02/16/2017 at 11:33 •
Hi, unfortunately due to a lack of resources this project has been postponed for over a year, I hope to purchase the equipment I need this summer to work on version 2. A 3D printer would be a good start. It won't take long to build.
01/25/2017 at 22:46 •
IN NEED OF SUITABLE FABRICATION FACILITIES
The design for project T has been improved and parts have been purchased but fabrication will not start until I have found suitable facilities so I have postponed this project for a year.
I am looking to get this project finished!
01/25/2017 at 22:43 •
I'll always miss version 1
01/25/2017 at 22:41 •
I've attached videos of version 1 of project T performing some control & propulsion actions for demonstration purposes.
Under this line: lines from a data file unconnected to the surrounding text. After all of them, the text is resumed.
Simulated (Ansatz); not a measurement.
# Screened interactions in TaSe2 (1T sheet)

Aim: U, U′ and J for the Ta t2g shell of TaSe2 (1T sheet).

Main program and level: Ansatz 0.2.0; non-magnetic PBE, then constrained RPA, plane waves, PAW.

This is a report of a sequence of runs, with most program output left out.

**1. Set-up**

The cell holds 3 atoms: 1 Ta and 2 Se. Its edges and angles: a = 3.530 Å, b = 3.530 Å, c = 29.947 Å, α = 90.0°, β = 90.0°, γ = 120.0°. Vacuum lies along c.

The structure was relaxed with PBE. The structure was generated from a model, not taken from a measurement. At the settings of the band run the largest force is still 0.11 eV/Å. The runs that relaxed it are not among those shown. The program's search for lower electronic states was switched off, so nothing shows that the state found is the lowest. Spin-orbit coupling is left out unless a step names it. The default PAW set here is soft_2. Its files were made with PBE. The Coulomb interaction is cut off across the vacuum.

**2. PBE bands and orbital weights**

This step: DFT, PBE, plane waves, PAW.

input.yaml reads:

As you can see having telemetry output with a measly Atmega328p caused significant delay in the responsiveness of the control loop. A teensy is far more suitable for this type of project.
01/25/2017 at 22:31 •
Time for propulsion measurements to define the values for the asymmetry of the thrust produced so that this can be factored into control software for stable flight.
Using my tablet as a Bluetooth controller to incrementally increase the % of throttle on the individual outputs
As well as a crude measuring stand setup and a camera recording the displayed values of thrust in grams.
This device was cheap and produced very poor results, after releasing applied force the value displayed would not return to 0 which showed this device was of true Chinese quality and hindered my 'science'
The graph showed a predictable result, as the coaxial rotor was twice the size and consisted of two rotors (2x2=4) the asymmetry was approximately 4 and more importantly it was apparently quite linear.
The testing also resulted in structural failure due to the lack of strong coaxial motor mount material. If only I had a workshop where I could machine aluminum..
Since balsa wood was easy to work with it was also easy to quickly make another mount which I used for testing software and concluded this version 1 of project T was not flight capable so my end objective for this version was not to get it to fly and that objective has been pushed to version 2 of project T which will require proper fabrication facilities.
01/25/2017 at 22:17 •
My least favourite part of any project - software
The software was long, messy and hard to follow for any life form other than myself.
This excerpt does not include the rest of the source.